Several residents in a Gulf Shores neighborhood are upset that they’re being asked to remove their flagpoles that are flying the American flag. The residents said the Home Owners Association (HOA) management group is denying building permits and fining them until their flagpoles are taken down.
Homeowners butting heads with their homeowners’ associations over flying the American flag is becoming more common across the country. The HOAs say it’s not about the flag, but the way it’s displayed. Homeowners, like a group of veterans who live in Craft Farms North in Gulf Shores feel it’s a personal attack on their patriotism and want clarity on why their HOA wants their flags to come down.
“It’s very confusing so I hired an attorney to try and be a mediator between us all and that’s helped somewhat, but there still is some confusion on what they say and what they do is two different things,” said homeowner and military veteran, Michael Perrow.
Perrow wants to display his American flag in a traditional way. His flagpole is in his backyard with his service flag flying under the Stars and Stripes. His neighbor, Daniel Ekberg is a two-time war veteran, who said he was shot at on a daily basis, risking his life for what the flag stands for. His flag is displayed in his front yard in a manner he said adheres to federal guidelines. For several months, both men said their HOA, Neighborhood Management, LLC out of Birmingham has been threatening them if the flagpoles don’t come down.
“It’s been five hundred and ten dollars from the time I put the flag up until now, on top of a two hundred-dollar initial fine equals seven hundred and ten dollars. Then, ten dollars a day,” Ekberg said of his fines. “I really don’t know what I’m going to do.”
The actions, submitted in writing from Neighborhood Management, LLC include the fines and for Perrow, denial of his permit to add a Florida room onto his home. The HOA hasn’t denied anyone the right to fly the American flag, but the neighborhood covenant states the poles must be attached to the home. With just that to work with, both men ran a bracket underground from the base of the flagpole and attached it to the house. They’re hoping Neighborhood Management, LLC will let the flagpoles stay.
“I do not want to use the American flag as a bargaining chip. I do not want to compromise,” Perrow said. “I do not feel that this display of this flag and this service flag is offensive to anybody.”

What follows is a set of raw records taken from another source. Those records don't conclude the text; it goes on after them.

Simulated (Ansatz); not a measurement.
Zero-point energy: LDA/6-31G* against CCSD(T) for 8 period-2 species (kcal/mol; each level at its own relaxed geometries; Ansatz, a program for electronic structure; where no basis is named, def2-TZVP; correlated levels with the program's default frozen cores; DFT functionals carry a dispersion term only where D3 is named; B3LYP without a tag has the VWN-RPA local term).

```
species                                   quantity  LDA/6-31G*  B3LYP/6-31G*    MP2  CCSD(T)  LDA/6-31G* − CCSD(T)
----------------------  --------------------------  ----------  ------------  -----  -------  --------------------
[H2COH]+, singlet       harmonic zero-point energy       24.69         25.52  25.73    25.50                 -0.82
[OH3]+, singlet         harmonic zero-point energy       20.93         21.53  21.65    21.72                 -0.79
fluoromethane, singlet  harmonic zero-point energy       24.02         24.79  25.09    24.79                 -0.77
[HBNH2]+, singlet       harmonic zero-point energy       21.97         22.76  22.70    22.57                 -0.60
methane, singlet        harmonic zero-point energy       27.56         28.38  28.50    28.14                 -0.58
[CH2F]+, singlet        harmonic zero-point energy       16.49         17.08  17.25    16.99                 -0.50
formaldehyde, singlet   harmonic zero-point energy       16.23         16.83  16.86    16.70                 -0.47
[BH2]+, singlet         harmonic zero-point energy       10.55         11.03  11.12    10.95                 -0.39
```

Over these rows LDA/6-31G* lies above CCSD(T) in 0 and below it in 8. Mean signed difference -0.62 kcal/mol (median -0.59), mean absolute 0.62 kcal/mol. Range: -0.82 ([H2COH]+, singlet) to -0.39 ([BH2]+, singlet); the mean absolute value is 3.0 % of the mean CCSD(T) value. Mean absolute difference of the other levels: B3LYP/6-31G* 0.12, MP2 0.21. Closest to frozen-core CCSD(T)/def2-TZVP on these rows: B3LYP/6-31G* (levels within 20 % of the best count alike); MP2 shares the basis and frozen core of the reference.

“I didn’t erect my flag to cause any trouble. I don’t want to fight with these people,” added Ekberg. “That was never my intentions, but they haven’t been able to tell me what I did wrong.”
Michael Perrow said the first letter he received denying his plan for the flagpole was postmarked on Veterans Day, which felt like a slap in the face.
In response to questions by Fox 10 News, Neighborhood Management, LLC issued the following statement regarding their standpoint on flagpoles in Craft Farms North:
"The Freedom to Display the American Flag Act of 2005 restricts the ability of HOAs to prohibit its members from flying the U. S. flag on their own property. Under the Act, however, HOAs are permitted to place reasonable restrictions on the time, place, and manner of the display.
Craft Farms North Property Owners’ Association, Inc. has always encouraged the display of the United States flag and military service flags in the community. Despite that, there was a historical prohibition against stand-alone flagpoles. In recent discussions, prior to your inquiry, the Association’s Advisory Board, which acts as the Architectural Review Committee and is made up of residents in the neighborhood, altered that policy to allow stand-alone flagpoles, subject to a few reasonable restrictions regarding design and location. Of the three flagpoles you’ve inquired about, one has been approved; the other two have not, but the Advisory Board, with the owners’ cooperation, is willing to continue to seek common ground with those residents to find acceptable flagpole design and location criteria."